Specificity in Architecture – Shared Principles

All of our work seeks to be idea driven – meaning we hope to bring something beyond program, budget, schedule and site constraints to each design challenge. Our website includes a tab that describes 7 ideas that have inspired us for more than two decades. To conclude our blog series on these ideas – I offer a few thoughts on “Specificity”.

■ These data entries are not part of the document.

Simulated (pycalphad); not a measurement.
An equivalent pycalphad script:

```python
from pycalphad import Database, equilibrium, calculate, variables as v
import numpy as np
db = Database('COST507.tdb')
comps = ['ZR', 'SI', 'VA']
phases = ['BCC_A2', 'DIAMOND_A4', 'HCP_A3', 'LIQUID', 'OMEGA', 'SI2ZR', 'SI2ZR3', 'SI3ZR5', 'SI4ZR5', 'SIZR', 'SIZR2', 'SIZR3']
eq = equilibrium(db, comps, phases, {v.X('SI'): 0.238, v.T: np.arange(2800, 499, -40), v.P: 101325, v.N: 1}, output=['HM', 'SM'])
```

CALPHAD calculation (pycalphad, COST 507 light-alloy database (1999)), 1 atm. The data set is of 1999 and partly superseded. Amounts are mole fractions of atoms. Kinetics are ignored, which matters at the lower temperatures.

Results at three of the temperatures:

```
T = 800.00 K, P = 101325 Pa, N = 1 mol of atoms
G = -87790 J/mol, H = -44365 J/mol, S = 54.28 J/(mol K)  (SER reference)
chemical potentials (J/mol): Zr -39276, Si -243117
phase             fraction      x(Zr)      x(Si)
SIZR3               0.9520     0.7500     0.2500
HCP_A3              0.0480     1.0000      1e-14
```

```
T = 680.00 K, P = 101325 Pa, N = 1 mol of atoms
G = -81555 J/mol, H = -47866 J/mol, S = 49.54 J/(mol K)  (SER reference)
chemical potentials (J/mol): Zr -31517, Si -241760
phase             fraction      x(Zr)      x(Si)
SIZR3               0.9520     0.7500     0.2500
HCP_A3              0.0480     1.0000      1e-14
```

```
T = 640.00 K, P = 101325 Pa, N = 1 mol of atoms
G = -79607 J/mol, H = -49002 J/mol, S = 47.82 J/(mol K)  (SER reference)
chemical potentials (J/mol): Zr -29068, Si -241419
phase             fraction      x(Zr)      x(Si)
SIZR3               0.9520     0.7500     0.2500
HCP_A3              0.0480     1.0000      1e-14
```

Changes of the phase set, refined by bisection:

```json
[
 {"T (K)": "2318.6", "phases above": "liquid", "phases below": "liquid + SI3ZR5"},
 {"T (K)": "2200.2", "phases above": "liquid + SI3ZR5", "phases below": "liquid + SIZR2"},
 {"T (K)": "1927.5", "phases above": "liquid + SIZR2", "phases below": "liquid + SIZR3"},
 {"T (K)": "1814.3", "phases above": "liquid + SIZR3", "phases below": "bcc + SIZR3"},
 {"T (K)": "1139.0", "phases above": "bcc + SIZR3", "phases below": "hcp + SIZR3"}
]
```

Specificity recognizes that every site is unique and demands a particular response. While we remain interested in architectural typology – we seek to imbue our work with the idiosyncratic, the special and often the romantic. We are inspired by both myth and fact – by daily rituals and spontaneous happenings. Sometimes we start with the local or the tested or the familiar and then attempt to offer it up in a way the invites fresh inspection. This can be at the scale of a detail or material or even a program. I offer three examples below (by others) of what I think we are driving at.

Donnell House in Sonoma

1. The Donnell House Swimming Pool (Sonoma, CA)
This pool designed by noted landscape architect Thomas Church in 1948 is regarded as the “mother” of all kidney-shaped pools. If one studies the photos of the pool – it is possible to make out a series of vernal pools off in the distance. The organic shape of the pool links itself to these shallow mirrors of water down in the valley below. The design makes a direct link to its setting. Church didn’t simply design “a” pool – but rather he created “the” pool for that site.


Eileen Gray's "Occasional Table"

2. Occasional Table (Eileen Gray, 1927)
Part of a group of pieces designed for the seaside love shack (Eileen Gray’s E-1027 House) she shared with Jean Badovici – this iconic little piece of furniture illustrates the power of specificity brought down to the level of a simple side table. The table was originally designed for Eileen’s sister (an occasional guest) who enjoyed breakfast in bed. Adjustable, lightweight and movable – the offset base allows one to pull the surface bed or chair- side. The table also folds down to allow for easy storage. It is as simple and functional as a good Shaker designed piece.


Thomas Jefferson's "Chambersea"

3. General Thomas Jefferson Chambers House, “Chambersea” (Anahuac, TX)
Perfectly adapted to its site and setting – this diminutive 4-room dwelling is one our favorite touchstones. Broad roofed porches on the north and south sides offer additional seasonal living space while shielding the rooms from direct heat gain. Vertical circulation (a spiral stair) is outside on the porch to leave rooms open and flexible. The decorative lattice on the west buffers against the late afternoon sun. The dwellings narrow section and opposing windows invite cross-ventilation. The owner’s love for Texas is proclaimed in the star shaped window.

Do you have any examples of “Specifity” in architecture and design??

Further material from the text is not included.